My experience with aiida

Me and aiida go way back, but sadly, I never got the opportunity to use it extensively until now. Lately, as I got more exposure, I feel the same as the first time I started experimenting with it: Lost!

I decided to do this post, not to do criticism – if anything, I am the last person to do it, as I have one or two repos that I need to find the time to finish documenting. I just like the idea and its purpose and would like to talk about it as a user, so that you don’t feel alone. Since it’s changing versions fast, it’s quite possible the issues I point out here will be solved soon.

If someone doesn’t know of what aiida is, it is an automation software than lets you run multiple simulations, read the outputs, adjust, re-run and basically it is like a little robot that does a lot of the boring work for you, while it’s fairly updated on new methods and algorithms (check this example).

And now on to my experience. First, the things I like about it:


Automation (obviously). When everything is set-up, I can just leave it running and then go read and write papers until it finishes.

Organised documentation: Even though I used multiple versions of it, I always found it easy to find the right version and compatibility, which happens when you do a good versioning job with git.

Responsive forum: There is a google group where I found most of the answers I wanted and was responsive to questions.

Future possibilities: While for now this software allows some tasks to become easier, what I love about aiida is the new directions it opens, like in high-throughput techniques, connections to language processing, machine learning etc.

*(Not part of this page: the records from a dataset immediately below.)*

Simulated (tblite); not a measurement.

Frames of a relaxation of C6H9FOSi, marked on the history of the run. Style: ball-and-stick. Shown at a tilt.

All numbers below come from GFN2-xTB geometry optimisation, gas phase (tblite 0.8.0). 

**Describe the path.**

And now to the parts that made me quit it for a while:


The versions hell!: Like all academic software not all of its parts where updated, so I run into some non-updated parts of the latest versions. So, if you use it, be prepared to contribute to reporting.

The version disappointment: Some modules only work with earlier versions of the software. I learnt this the hard way, as I has to re-install aiida including all codes and databases so that I can make the module versions compatible. Just note that I did this because I still had no significant data in the base and had no patience to go through the documentation for downgrading/upgrading.

The hidden insides: The examples given don’t always cover what you want to do. To change them, you need to get into coding in a level a bit more advanced than that of a user.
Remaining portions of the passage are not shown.